This week we celebrate Independence Day. I am grateful to be an American for many reasons. I appreciate the protection I have of writing without the fear of censorship hanging over me. I am thankful that we gather together weekly in corporate worship: an act for which I’ve never been threatened. I am blessed to have had the opportunity to vote for local and national officials at every election since I’ve turned 18. Democracy is a gift. There’s much to be grateful for this Independence Day.
But my national citizenship is not ultimate. When God rescued me, I was granted new citizenship. The Kingdom of Heaven is of infinitely more value than the United States of America. A perfect King rules the Kingdom of Heaven: its laws flawless, and its systems just. None live in poverty. Its citizens wake up every day with joy.

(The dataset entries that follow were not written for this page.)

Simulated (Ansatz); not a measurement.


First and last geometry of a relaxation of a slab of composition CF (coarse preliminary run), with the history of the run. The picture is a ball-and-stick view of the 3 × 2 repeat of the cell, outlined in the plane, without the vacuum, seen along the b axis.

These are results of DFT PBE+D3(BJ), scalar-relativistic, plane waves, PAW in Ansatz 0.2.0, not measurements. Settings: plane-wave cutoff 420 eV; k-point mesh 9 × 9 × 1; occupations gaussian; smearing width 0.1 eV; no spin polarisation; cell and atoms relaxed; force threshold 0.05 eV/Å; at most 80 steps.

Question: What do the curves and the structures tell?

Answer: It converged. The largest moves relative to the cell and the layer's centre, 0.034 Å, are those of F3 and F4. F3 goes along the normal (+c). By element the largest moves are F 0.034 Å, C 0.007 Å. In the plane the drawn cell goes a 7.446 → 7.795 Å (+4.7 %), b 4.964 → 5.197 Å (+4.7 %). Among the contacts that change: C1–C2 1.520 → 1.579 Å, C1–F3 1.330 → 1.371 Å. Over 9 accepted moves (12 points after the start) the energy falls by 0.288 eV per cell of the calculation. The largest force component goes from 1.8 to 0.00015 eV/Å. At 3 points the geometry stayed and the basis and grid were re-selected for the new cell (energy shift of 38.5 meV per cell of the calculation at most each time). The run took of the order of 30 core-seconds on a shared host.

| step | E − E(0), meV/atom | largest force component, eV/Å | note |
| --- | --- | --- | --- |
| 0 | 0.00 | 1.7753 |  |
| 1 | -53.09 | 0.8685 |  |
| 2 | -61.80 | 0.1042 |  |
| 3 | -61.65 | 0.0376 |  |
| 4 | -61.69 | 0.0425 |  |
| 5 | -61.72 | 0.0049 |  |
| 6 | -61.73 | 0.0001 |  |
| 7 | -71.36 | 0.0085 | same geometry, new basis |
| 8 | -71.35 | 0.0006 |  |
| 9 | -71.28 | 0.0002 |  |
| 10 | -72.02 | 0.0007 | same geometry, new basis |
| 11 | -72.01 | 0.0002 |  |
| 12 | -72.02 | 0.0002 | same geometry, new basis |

As an American citizen, I celebrate my rights and freedoms. As a citizen of the Kingdom of God, I celebrate the one to whom I have surrendered my rights and liberties. As a citizen of Christ’s Kingdom, I acknowledge my profound dependence, not independence.
If your faith is in Christ, you are a subject of the King. We are dependent on him for life, for hope, for all things. Independence, spiritually speaking, is spiritual death. Paul explains the relationship this way in Philippians 3, “For many, of whom I have often told you and now tell you even with tears, walk as enemies of the cross of Christ. Their end is destruction, their god is their belly, and they glory in their shame, with minds set on earthly things. But our citizenship is in heaven, and from it we await a Savior, the Lord Jesus Christ, who will transform our lowly body to be like his glorious body, by the power that enables him even to subject all things to himself” (Phil 3:18-21).
Do you see what Paul connects our self-realization to? Our death. If we seek radical freedom, the ability to do whatever we want, to pursue our desires without restriction, to have our bellies be our gods, our end “is destruction.”
Our sinful hearts tell us to satisfy our desires. Our culture tells us that whatever we do, we ought to fulfill our longings. Unfulfilled desires are our enemy. The one who gives into his wants is happy. The one who represses his yearnings is in misery. In fact, our culture takes this further still: you are your desires. Whether you are attracted to men or women or long to live as a man or a woman is at the very heart of your identity, our culture tells us.
We Americans have an insatiable appetite for our freedoms. We demand them. Whether it is our right to free speech, to bear arms, to fair treatment, or to our safety, we guard our rights fiercely. Jesus reminds us that as citizens of his kingdom, we give up our rights to him. He cautions, “For whoever would save his life will lose it, but whoever loses his life for my sake will save it” (Lk 9:24). The only way into the kingdom of God is dependence.
But here is the promise of that dependence: unlike some of our leaders who at times have left a wake of broken promises, selfish actions, cowardice, and injustice, we serve a perfect King. Whereas our leaders can seek their own good: their power, their egos, and their fame, Jesus Christ gave up his rights as the Son of God to take “the form of a servant” (Phil 2:6) to pay the price of our citizenship.
This is a kingdom worth living for. This is a kingdom worth giving our rights for. This is a kingdom worth celebrating.
We represent the Kingdom of God in the United States as ambassadors (Eph 6:20). We are trumpeters of the great and beautiful dependence we have been given in Jesus Christ.